LCA LCCA SimaPro Biochar Biomass Pyrolysis Bioenergy Wood Pellets


Biochar1-based bioenergy production through slow pyrolysis2 of sustainably produced biomass feedstock is one of the simplest and cheapest method among several carbon capture and storage (CCS) methods (Woolf et al. 2010). Production of biochar and bioenergy is gaining significant momentum worldwide over the last decade with a steady growth of 3 % per year (IEA 2015; IBI 2016). Growing worldwide attention towards combating the adverse impacts of climate change, and the future courses of actions towards climate related issues were willfully agreed during the recent (2015) climate conference in Paris by different nations. Canada made a further commitment to achieve 30 % reduction in CO2 from 2005 levels by 2030 which basically lies within the provincial jurisdictions as management of natural resources is a provincial affair in Canada. The Province of Ontario further targeted to reduce 37 % CO2 from 1990 levels by 2030 (Lyman 2015; MOECC 2015). As a forest resource rich province, Ontario has the best opportunity to utilize its forest-based biomass to reduce carbon emission by reducing its dependency towards much debated fossil fuel. A significant step towards this has already begun in Ontario as the province legally banned coal burning for the power generation.

Use of biomass-based feedstocks especially from agriculture and forestry has been popular in recent years. Northwestern Ontario (NWO), in particular, has a rich and sustainable source of woody biomass supply through the sustainable management of about 12 million ha of productive forest through 18 Forest Management Plans (MNRF 2015). Several previous studies (Wood and Layzell 2003; Hacatoglu et al. 2011; Kennedy et al 2011; Alam et al. 2012) have also indicated that the NWO forests are capable of sustainably supplying enough biomass feedstock to generate electricity from power-generating stations, which used coal as feedstock until 2014. One of the limiting factors in the use of biomass feedstock for power generation is the energy density and its vast variability within different types of woody biomass. To overcome this limitation and to continue a sustained supply of the feedstock, the wood biomass raw materials are being processed and pelletized. Atikokan generating station (AGS-200 MW) in NWO, a coal burning power plant recently converted to wood burning facility has already started using locally produced wood pellets to produce clean electricity. Although the production of bioenergy3 is a fairly established technology, it is not economically competitive compared to the production of energy using fossil fuel, because of its high cost of production (Klinar 2016). The other secondary issue related to bioenergy production that is gaining momentum is landfilling with wood ash, which may contain heavy metals. If these issues are not properly addressed, bioenergy production may lose its competitive edge as a clean energy producing technology. Co-production of biochar with bioenergy, and applying biochar back to the land from where the biomass feedstock originated is suggested as one of the most feasible solutions for GHG emissions and waste management issues (Lehmann and Joseph 2009). Several life cycle analysis studies including our study (Homagain et al. 2015) have shown GHG emissions reduction with co-production (Winsley 2007; Roberts et al. 2010; McElligott et al. 2011; Sohi 2013). However, there is no study to our knowledge, which conducts a comprehensive life cycle cost assessment of the biochar-based bioenergy system, and accounts for every step of the production and use cycle.

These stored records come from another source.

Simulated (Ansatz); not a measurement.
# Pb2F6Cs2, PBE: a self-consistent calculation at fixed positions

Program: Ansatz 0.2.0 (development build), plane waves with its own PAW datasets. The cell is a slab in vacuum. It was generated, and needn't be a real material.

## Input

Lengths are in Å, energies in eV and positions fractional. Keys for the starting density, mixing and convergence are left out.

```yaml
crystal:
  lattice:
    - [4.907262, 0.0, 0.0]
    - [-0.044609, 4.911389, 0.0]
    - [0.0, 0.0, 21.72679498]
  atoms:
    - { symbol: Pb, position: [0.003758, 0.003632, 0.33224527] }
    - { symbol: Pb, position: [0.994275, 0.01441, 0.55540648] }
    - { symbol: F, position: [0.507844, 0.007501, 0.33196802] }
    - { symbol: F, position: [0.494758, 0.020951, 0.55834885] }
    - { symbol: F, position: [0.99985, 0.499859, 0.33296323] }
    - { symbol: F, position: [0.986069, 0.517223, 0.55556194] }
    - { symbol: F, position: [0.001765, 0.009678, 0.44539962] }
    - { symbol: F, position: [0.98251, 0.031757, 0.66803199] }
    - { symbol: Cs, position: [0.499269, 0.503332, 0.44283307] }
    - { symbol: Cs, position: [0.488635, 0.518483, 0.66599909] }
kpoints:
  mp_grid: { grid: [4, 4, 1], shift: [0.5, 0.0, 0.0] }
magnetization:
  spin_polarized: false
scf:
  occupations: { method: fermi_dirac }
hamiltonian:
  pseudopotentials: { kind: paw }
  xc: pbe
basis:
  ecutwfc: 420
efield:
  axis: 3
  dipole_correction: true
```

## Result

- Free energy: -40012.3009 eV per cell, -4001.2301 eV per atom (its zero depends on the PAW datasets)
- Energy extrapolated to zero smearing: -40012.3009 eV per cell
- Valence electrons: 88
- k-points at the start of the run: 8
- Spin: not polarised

Most of the related studies in literature focus on economic assessment of biochar systems (McCarl et al. 2009; Pratt and Moran 2010; Roberts et al. 2010; Galinato et al. 2011; Shackley et al. 2011; Yoder et al. 2011). These studies typically found that the potential economic profitability of biochar production systems varies depending on the feedstock used (Roberts et al. 2010; Cleary et al. 2015), the conversion technology employed (Pratt and Moran 2010; Bruun et al. 2011), or the inclusion of carbon sequestration subsidies or carbon credits1 4 reflecting the social value of GHG mitigation (Pratt and Moran 2010; Roberts et al. 2010; Galinato et al. 2011; Shackley et al. 2011). One study, modeling the trade-off between product yield and product quality as conversion temperature increases, has explored the implications of different production techniques and resulting variations in biochar properties for overall system performance (Yoder et al. 2011). Recent techno-economic assessments of slow-pyrolysis biochar and heat production (Klinar 2016; Patel et al. 2016) also showed that the biochar system can be profitable provided it is customized into the local production system. The size and scale of the biochar system affects the cost and its economic viability. Studies that compared the life cycle costs of different scale bioenergy systems with (Kulyk 2012) and without (Roberts et al. 2010; Cleary et al. 2015) biochar land application found that production cost of large-scale plant is lower than smaller scale plant but the GHG mitigation cost for large-scale plant is very high as compared to the smaller plant. For the purpose of this paper, we define ‘biochar-based bioenergy’ as the energy (char, syngas and bio-oil) produced by slow pyrolysis of woody biomass in a pyrolysis plant in the absence of oxygen. Bio-oil and syngas are then converted into electricity and biochar is applied in the same forest land where the raw material was collected. In this paper we assess the life cycle cost of producing biochar-based bioenergy and its land application with high and low availability scenario of biomass feedstock in NWO, Canada.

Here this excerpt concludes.